Former French minister Anne-Marie Couderc was named non-executive chairman at the French-Dutch group, which has been hit by months of strikes as unions seek a 5.1 percent pay rise at Air France this year.
Gagey, 61, will sit on a new management committee alongside Franck Terner and Pieter Elbers, CEOs of the French and Dutch operations respectively, who will act as his deputies.
But the board indicated that the temporary CEO will not have a mandate to find a way out of a pay dispute which management says has cost at least 300 million euros due to strikes since February.
"Regarding the ongoing labour dispute at Air France... the Air France CEO does not have a new mandate to take decisions that would jeopardise the growth strategy approved by the Air France-KLM board of directors," a statement said.
Janaillac had put his job on the line by calling a company-wide vote at Air France on whether to accept a proposed seven percent pay rise over four years.
He announced his resignation on 4 May after staff rejected the pay deal, sending the group's shares nosediving.
The board hailed Janaillac's track record, saying he had produced strong results since 2016 which had enabled a "successful turnaround and growth", and expressed "deep regret" over the strikes.
"These strikes will also have a negative impact on the group's financial results," the board said.
French Economy Minister Bruno Le Maire warned this month that "the survival of Air France is in the balance" as the strikes since February have repeatedly forced the airline to cancel around a quarter of flights a day.
Air France-KLM reported a net loss of 269 million euros for the first quarter, weighed down by the strikes.
Unions have said the pay rises offered are too little after six years of salary freezes, but management warns that improving company finances are vulnerable to competition from the Gulf and low-cost European carriers.

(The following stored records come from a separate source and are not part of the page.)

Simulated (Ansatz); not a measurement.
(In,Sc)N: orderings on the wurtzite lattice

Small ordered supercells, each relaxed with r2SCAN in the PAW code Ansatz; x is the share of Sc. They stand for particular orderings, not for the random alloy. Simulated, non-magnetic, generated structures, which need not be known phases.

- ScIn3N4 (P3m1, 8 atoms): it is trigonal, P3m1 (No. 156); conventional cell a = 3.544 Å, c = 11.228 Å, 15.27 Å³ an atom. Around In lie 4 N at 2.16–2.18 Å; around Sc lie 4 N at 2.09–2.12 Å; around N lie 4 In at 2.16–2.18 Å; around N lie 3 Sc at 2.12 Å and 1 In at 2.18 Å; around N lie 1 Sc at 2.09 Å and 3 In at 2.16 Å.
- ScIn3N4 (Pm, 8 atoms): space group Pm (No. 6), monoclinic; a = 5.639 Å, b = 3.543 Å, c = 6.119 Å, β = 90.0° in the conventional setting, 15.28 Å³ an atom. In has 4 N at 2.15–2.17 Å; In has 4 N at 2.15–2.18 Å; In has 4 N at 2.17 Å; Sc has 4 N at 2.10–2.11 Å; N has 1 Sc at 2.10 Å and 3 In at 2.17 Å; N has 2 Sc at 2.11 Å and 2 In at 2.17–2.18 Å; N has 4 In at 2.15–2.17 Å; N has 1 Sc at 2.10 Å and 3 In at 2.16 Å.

The board said the interm management structure would be in place "for the shortest-possible period" needed to appoint Janaillac's successor, without imposing a specific time limit.
Couderc, a lawyer by training and an Air France board member since 2016, is a onetime protegee of former French president Jacques Chirac who has spent her career between business and politics.
The 58-year-old served as employment minister and then labour minister in the 1990s before going back to the private sector as assistant general manager at publishing house Hachette.
She then took charge of French media distribution firm Presstalis, where her experience of lengthy labour disputes may come in handy for the new job at Air France.
Couderc launched a restructuring plan at Presstalis in 2012 which slashed the workforce in half, prompting repeated strikes which blocked the distribution of newspapers.